Tuesday, January 01, 2008

The State of the States

Now that 2008 is here, let's take a look at that other sport that starts its regular season this week -- presidential politics.

Most of the screaming of late has been about the process. Why Iowa and New Hampshire with all the influence? Why not some state that has influence for real, all the time, like California? Or Ohio? Or Florida? Nah, forget Florida. They used up their influence in that fiasco they gave us 7-plus years ago.

There's actually a bigger question - why ANY state?

The Democratic and Republican parties are private enterprises, not governmental agencies. They don't have to go through the primary process at all if they didn't feel like it.

Nope. All they have to do is gather the leaders of their parties together in a room and haggle in private. When they are done, come out and tell us who they've nominated. We the people, and not paid members of any political party, can then vote for who we like.

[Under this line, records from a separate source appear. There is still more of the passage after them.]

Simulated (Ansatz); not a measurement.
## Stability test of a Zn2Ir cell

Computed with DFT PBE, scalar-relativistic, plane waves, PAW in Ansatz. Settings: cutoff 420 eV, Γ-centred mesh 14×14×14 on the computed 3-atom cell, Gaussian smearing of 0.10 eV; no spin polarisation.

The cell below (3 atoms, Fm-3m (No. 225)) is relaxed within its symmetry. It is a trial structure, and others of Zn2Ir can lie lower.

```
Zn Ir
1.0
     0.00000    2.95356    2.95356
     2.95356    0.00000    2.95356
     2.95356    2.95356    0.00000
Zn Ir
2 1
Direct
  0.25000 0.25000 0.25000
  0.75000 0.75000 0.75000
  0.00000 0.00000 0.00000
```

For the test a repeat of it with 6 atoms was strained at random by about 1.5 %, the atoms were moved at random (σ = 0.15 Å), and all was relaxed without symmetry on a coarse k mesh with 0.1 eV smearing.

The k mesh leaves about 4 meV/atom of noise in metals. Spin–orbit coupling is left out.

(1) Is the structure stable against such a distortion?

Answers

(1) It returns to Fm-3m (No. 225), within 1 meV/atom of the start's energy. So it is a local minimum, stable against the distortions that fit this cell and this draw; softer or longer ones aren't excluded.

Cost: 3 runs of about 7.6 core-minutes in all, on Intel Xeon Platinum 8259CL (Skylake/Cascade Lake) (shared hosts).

Such a system would save the taxpayers millions of dollars in matching funds given to candidates to support their campaigns. It would free up millions of dollars spent by states to hold primary elections. Why states spend public dollars to subsidize private companies, that have substantial fundraising systems, in their leadership selection process will never cease to gall me. It would also significantly shorten the campaign cycle from two years to several months.

Alas, there's a very big reason this change will never happen. And it's the same reason the Cubs are for sale: The need for media companies to generate dollars.

Anyone see CNN or Faux News lately? Non-stop campaign talk (excluding the occasional Spears-Pregnancy update - which one got knocked up now?). They need the horse race to fill their broadcast hours. Why won't the states get rid of the primary process? Same reason. The local TV and radio stations all want the revenue from the various state, local, and federal campaigns.

There's talk that this will be the swan song for the Iowa Caucuses. That's only a good thing if they are replaced with nothing.